The Biden administration's outlook on immigration is similar to the administrations of past presidents from both parties prior to Trump, Alden said. Besides some minor staff additions to process more asylum cases, Biden is mostly trying to return the system to how it was before Trump took office by rolling back Trump's policies.

Biden's perspective on interior enforcement, leading to the arrest of unauthorized migrants, is similar to that of presidents Barack Obama and George W. Bush. All three administrations prioritized not removing people who have been in the U.S. for long, have jobs, and often have U.S. citizen children. Instead, these administrations prioritized targeting people who have committed crimes or entered the U.S. recently, Alden said.

Previous administrations worked with Mexican authorities to address border issues and the Biden administration is working directly with officials in Central American countries, where many of the migrants originated.

"But Donald Trump had moved the bar very, very far," Alden said. "And so now the Biden administration gradually returning border management to that more normal situation is decried by conservatives as an open-borders policy. Because the Trump administration was prepared to go so far in closing down the borders, any move from that in comparison looks like an 'open-borders' policy."

Streamlining asylum cases under Biden

The Biden administration has turned its attention to more efficient asylum hearings, Mittelstadt wrote. With an improved system for processing cases, the U.S. could determine more quickly who has a valid case to stay in the U.S. The administration seeks to have more asylum officers hear asylum cases rather than put these cases in the backlogged immigration court system, Mittelstadt wrote.
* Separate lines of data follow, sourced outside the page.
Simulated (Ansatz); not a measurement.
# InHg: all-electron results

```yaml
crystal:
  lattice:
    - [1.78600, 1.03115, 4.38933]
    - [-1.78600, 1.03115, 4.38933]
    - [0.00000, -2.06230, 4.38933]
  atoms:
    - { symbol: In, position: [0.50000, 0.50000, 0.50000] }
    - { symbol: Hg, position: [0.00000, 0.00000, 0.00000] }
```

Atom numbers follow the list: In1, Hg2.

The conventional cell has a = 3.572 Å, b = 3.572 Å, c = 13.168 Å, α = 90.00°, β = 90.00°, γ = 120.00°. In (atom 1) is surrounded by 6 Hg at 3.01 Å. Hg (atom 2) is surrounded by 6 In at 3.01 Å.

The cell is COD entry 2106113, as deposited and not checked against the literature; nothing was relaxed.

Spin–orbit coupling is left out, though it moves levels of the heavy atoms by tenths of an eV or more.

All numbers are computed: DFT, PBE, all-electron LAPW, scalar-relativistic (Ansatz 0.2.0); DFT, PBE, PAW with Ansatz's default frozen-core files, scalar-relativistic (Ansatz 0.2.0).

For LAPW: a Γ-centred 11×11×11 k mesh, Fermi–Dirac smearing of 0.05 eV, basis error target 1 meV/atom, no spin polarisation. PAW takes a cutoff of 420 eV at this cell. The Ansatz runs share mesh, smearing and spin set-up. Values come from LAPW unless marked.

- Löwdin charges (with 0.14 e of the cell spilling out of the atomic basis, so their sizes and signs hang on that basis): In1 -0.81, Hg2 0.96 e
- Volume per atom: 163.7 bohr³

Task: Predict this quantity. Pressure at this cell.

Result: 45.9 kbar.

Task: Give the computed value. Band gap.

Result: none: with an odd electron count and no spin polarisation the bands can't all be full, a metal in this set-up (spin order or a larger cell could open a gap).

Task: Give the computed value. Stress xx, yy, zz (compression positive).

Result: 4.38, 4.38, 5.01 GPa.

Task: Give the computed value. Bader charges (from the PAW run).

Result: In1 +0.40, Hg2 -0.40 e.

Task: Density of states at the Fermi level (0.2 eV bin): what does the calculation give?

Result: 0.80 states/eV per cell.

It is also expanding alternatives to detaining migrants, such as with ankle bracelets and smartphone tracking. Mittelstadt noted a record number of migrants are being placed in these programs.

Trump implemented the Migrant Protection Protocols, which allowed U.S. authorities to send asylum seekers to Mexico while they wait for an immigration judge to review their case. The policy, implemented in January 2019, ended up limiting both legal and illegal immigration. It had 68,000 people enrolled by the end of 2020.

The Trump administration also made asylum agreements with El Salvador, Guatemala, and Honduras that required asylum seekers in the region to first seek refuge in those countries before applying to the U.S.

"If you go back to the pre-Trump world, the difference between Republicans and Democrats tended to be in resources. Republicans would show they were tough on the border by hiring lots more border patrol agents, or hiring more ICE (Immigration and Customs Enforcement) agents," Alden said. "But they never did anything that was as close to as radical as what Trump did with the safe third country agreements (with El Salvador, Guatemala, and Honduras), or the Migrant Protection Protocols, or Title 42. These were all massive changes to how the United States dealt with border crossers and asylum seekers."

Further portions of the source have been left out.